In the Rajdeep Sardesai show you asked people in the field to write to you on observations and suggestions with regards to the Startup initiative.
In continuation, I am listing below my thoughts.
1. Definition
As per the policy, entities cleared by DIPP are the ones that will be classified as Startups.
My take: Why should DIPP approve/ certify an entity? Why can’t the government take the ROC’s approval process as the basis? An entity registered with the ROC and whose paid up capital is less than a specific amount, say 25 crores, can be defined as a startup.
2. Background
The policy has a clause that the startup should come through an incubator or have a patent.
My take: Why should the incubation process be insisted? Why should a startup always come through an incubator? This breeds intermediaries, who are not always essential for the rise or functioning of a startup.
As regards patent, it is good that the government acknowledges the importance of patenting, but an organisation can offer employment and generate revenues without patents. These two conditions, in my view, can be done away. How many of the listed companies have filed patents?
3. Innovation
The policy states that the entity should not be carrying out operations that are similar to existing entities.

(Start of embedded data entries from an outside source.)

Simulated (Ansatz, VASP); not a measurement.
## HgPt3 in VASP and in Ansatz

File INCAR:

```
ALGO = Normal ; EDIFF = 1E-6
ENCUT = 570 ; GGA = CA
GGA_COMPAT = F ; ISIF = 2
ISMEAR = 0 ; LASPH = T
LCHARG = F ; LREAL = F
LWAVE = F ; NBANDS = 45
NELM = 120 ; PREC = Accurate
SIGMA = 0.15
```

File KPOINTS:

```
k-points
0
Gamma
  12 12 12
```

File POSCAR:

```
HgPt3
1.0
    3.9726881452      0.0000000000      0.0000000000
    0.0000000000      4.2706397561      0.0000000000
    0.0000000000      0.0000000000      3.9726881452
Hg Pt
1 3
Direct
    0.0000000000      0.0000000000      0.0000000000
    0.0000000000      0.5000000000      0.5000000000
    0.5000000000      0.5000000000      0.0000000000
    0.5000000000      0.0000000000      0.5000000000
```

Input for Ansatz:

My take: If the intent is to allow market forces to play, there should be no restriction on the operations of the startup. This clause eliminates many a startup from being recognised as a ‘startup’. Reports say that about 60% of the existing startups cannot be considered as a startup, by this clause. This is an unfair clause and only aids people who have already established business. It dissuades people from starting new initiatives. Further, it triggers discussions and debates on how similar or different is the operations/ business model of an entity. Additionally, the DIPP would not have a database of all the operations and business models of all the entities operating in India.
4. Income tax exemption on profits
My take: The policy provides exemption for 3 years. It is a fact that the first year goes into developing the operations and business model. The second year goes into building the market. Profits, if any, can be seen in the 3rd year, at the earliest. Thus, exemption provided in the first 2 years is if no consequence. Kindly consider to provide the exemption for 5 years. Only then would there be any benefit to startups.
5. Corpus of 10,000 crores
The policy creates a corpus that will be routed through Angel/ Venture Capital Funds.
My take: I understand that it is not possible for the government to directly fund the startups. The availability of this corpus to the funds along with the proposed capital gains tax benefits should ideally allow the funds to value the startups better. But, how will you ensure that the intermediaries do not use this as an opportunity to improve their profitability and avoid passing on the benefits to startups.
6. Reduced patent fee
The policy states that 80% of the patent fees will be waived for startups.
My take: The policy asks for a startup to have a patent, while the reduced fee will be applicable only for entities that are classified as startups. This is a cyclical definition. I hope the procedures that are expected to be rolled out will throw light on this ambiguity.
I trust these points will be taken into consideration.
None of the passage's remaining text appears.